Jainism, Buddhism and Ajivika Philosophy in Tamil Nadu
• To know the sources and literature of heterodox religious sects: Jainism, Buddhism and Ajivikam
• To gain knowledge of the teachings of Mahavira, Buddha and Gosala, the founder of Ajivika sect.
• To acquaint ourselves with the monuments of the above-mentioned religious sects in Tamil Nadu.
Jainism in Tamil Nadu
During the 6th century B.C. (BCE), according to the Bigha Nitaya (an ancient Buddhist tract), as many as 62 different philosophical and religious schools flourished in India. However, among these numerous sects, only the Ajivikas survived till the late medieval times. But Jainism and Buddhism continued to flourish until the modern times. Buddha and Mahavira, the founders of these two faiths, based their ethical teachings against the sacrificial cult of the Vedic religion. Their teachings were preserved and passed on through monks, who were drawn from various social groups.
Sources and Literature: Jainism
Mahavira's preaching was orally transmitted by his disciples over the course of about one thousand years. In the early period of Jainism, monks strictly followed the five great vows of Jainism. Even religious scriptures were considered possessions and therefore knowledge of the religion was never documented. Two hundred years after the attainment of nirvana (death) of Mahavira, Jain scholars attempted to codify the canon by convening an assembly at Pataliputra. It was the first Jain council to debate the issue, but it ended as a failure because the council could not arrive at a unanimous decision in defining the canon. A second council held at Vallabhi, in the 5th century A.D., was, however, successful in resolving the differences. This enabled the scholars of the time to explain the principles of Jainism with certainty. Also, over time, many learned monks, older in age and rich in wisdom, had compiled commentaries on various topics pertaining to the Jain religion. Around 500 A.D. (CE) the Jain acharyas (teachers) realised that it was extremely difficult to keep memorising the entire Jain literature complied by the many scholars of the past and present. In fact, significant knowledge was already lost and the rest was tampered with modifications. Hence, they decided to document the Jain literature as known to them
Five Great Vows of Jainism: 1. Non-violence – Ahimsa; 2. Truth– Satya; 3. Non-stealing – Achaurya; 4. Celibacy/Chastity – Brahmacharya; 5. Non-possession – Aparigraha.

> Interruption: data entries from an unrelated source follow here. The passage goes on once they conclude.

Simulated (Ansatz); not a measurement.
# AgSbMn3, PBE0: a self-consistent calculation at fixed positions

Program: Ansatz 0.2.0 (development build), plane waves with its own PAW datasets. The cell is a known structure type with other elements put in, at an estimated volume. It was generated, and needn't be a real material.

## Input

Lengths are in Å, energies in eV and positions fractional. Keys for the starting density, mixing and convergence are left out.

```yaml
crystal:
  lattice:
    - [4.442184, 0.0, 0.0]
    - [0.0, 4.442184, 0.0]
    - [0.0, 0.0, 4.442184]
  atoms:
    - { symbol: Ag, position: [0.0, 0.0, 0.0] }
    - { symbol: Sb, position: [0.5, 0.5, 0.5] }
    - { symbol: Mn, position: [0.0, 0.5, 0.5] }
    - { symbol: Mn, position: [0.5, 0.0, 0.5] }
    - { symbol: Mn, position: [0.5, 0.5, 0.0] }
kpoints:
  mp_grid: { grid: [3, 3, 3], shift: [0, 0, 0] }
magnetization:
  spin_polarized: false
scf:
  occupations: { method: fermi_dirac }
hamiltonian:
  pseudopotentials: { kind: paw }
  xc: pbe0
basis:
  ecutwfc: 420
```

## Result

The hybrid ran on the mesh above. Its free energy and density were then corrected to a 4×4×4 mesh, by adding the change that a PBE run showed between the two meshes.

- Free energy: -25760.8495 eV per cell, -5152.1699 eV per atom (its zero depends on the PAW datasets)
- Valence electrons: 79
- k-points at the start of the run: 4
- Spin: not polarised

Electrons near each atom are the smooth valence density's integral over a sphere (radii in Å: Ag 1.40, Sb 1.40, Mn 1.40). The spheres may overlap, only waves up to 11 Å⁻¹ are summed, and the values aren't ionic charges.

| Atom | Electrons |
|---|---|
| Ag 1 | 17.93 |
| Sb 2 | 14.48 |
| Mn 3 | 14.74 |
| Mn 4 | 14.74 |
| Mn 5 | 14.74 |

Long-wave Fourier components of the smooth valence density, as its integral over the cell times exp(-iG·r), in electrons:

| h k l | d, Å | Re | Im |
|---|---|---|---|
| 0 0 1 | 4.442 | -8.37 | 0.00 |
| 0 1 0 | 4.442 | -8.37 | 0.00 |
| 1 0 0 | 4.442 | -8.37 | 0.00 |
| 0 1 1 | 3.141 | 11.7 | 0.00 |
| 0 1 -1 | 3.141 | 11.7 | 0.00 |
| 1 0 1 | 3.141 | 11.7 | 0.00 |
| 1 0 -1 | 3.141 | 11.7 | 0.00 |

A major split occurred in Jainism (1st century B.C.), giving rise to two major sects, namely Digambaras and Swetambaras. Both the Digambaras and the Swetambaras generally acknowledge the Agama Sutras to be their early literature, while they do differ with regard to their content and interpretation.
Jain literature is generally classified into two major categories.
1. Agama Sutras
Agama Sutras consists of many sacred books of the Jain religion. They have been written in the Ardha-magadhi Prakrit language. Containing the direct preaching of Mahavira, consisting of 12 texts, they were originally compiled by immediate disciples of Mahavira. The 12th Agama Sutra is said to have been lost.
2. Non-Agama Literature
Non-Agama literature includes commentary and explanation of Agama Sutras, and independent works, compiled by ascetics and scholars. They are written in many languages such as Prakrit, Sanskrit, old Marathi, Rajasthani, Gujarati, Hindi, Kannada, Tamil, German and English. Recognition was given to 84 books, and among them, there are 41 sutras, 12 commentaries and one Maha Bhasya or great commentary. The 41 sutras include 11 Angas (scriptures followed by Swetambaras), 12 Upangas (instructions manuals), five Chedas (rules of conduct for the monks), five Mulas (basic doctrine of Jainism) and eight miscellaneous works, such as Kalpasutra of Bhadrabahu. It is believed that the Panchatantra has a great amount of Jain influence.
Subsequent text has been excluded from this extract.